Following a decision by Kingston City Council on Tuesday, Dec. 20, 2022, a National Wall of Remembrance will be constructed at Macdonald Park near downtown Kingston. The wall is a joint partnership between the City of Kingston and the National Wall of Remembrance (NWOR) Association, a Kingston-based group dedicated to honouring Canadian veterans who gave the ultimate sacrifice.
At a meeting on July 9, 2019, City Council approved a motion to construct a National Wall of Remembrance, with the wall meant to “offer a quiet place of reflection and remembrance for all of Canada’s fallen heroes.” Since then, City staff have been working with the Association on a plan to implement the project, which included identifying a suitable location for the monument.
A report presented to Council ahead of Tuesday night’s meeting recommended the wall be housed at Macdonald Park in downtown Kingston. “Macdonald Park, which is included in the Old Sydenham Heritage Conservation District, is a site rich with both local and national history, especially pertaining to military uses and commemorations, making it an ideal location for the project,” the report stated.
In terms of the heritage implications of the monument, which will be constructed in the existing green space between the parking lot and King Street East, the report noted that Heritage Kingston did not express any concerns when it reviewed the proposal. “Additional input received from the committee in regard to the memorial’s design, thematic content, and details of the installation continue to be considered by the NWOR committee as their plans are finalized,” the report noted.
As an installation dedicated to honouring fallen veterans, the monument’s design will evoke a sense of “remembrance,” as it takes on the shape and colour of the poppy, a common symbol of remembrance in Canada. “Emphasizing the idea of Remembrance as a continual act, the centre of the poppy has a bright red band with the words, ‘Lest We Forget,’” noted the proposal report.
The National Wall of Remembrance is not meant to serve as a “war memorial,” nor does it replace existing memorials, such as the Cross of Sacrifice cenotaph or the Memorial Wall at the Veterans Memorial Garden. Instead, according to the initial motion in support of the project, the NWOR will “create a single community space where families, friends, and visitors can gather to pay homage to the Canadian war dead.”
Construction of the monument will be paid for exclusively by the NWOR Association, which, according to the staff report, “has raised significant funds in support of this project.” Once the project is finished, the wall will be transferred to the City of Kingston’s possession, at which point the Association will continue to provide financial support for the care and maintenance of the installation.

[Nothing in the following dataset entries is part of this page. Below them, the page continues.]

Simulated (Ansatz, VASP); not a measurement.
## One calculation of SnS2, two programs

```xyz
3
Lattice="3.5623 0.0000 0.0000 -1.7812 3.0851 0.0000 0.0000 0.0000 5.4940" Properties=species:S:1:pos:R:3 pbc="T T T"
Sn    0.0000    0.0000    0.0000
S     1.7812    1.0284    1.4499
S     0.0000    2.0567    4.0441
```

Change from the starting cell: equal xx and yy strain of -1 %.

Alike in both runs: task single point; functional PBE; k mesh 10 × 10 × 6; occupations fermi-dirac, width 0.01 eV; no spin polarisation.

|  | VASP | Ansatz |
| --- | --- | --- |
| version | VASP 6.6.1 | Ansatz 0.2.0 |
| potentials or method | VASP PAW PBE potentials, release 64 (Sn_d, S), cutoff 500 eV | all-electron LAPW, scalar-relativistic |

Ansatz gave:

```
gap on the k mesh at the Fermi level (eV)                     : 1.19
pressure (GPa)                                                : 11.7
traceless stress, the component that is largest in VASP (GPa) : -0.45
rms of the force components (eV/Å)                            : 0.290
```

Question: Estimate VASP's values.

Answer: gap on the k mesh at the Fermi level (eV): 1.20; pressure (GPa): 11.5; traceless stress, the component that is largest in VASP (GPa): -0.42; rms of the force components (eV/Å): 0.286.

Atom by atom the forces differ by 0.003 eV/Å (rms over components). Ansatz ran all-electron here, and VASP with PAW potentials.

Now that the project has received additional approval from Council, City staff will begin working with the Association to draft the necessary legal agreements for the installation at Macdonald Park. Major next steps include the project’s archeological assessment, which is expected to be conducted during the first half of 2023. If all goes according to plan, the monument should be finished by the end of 2024, according to the City.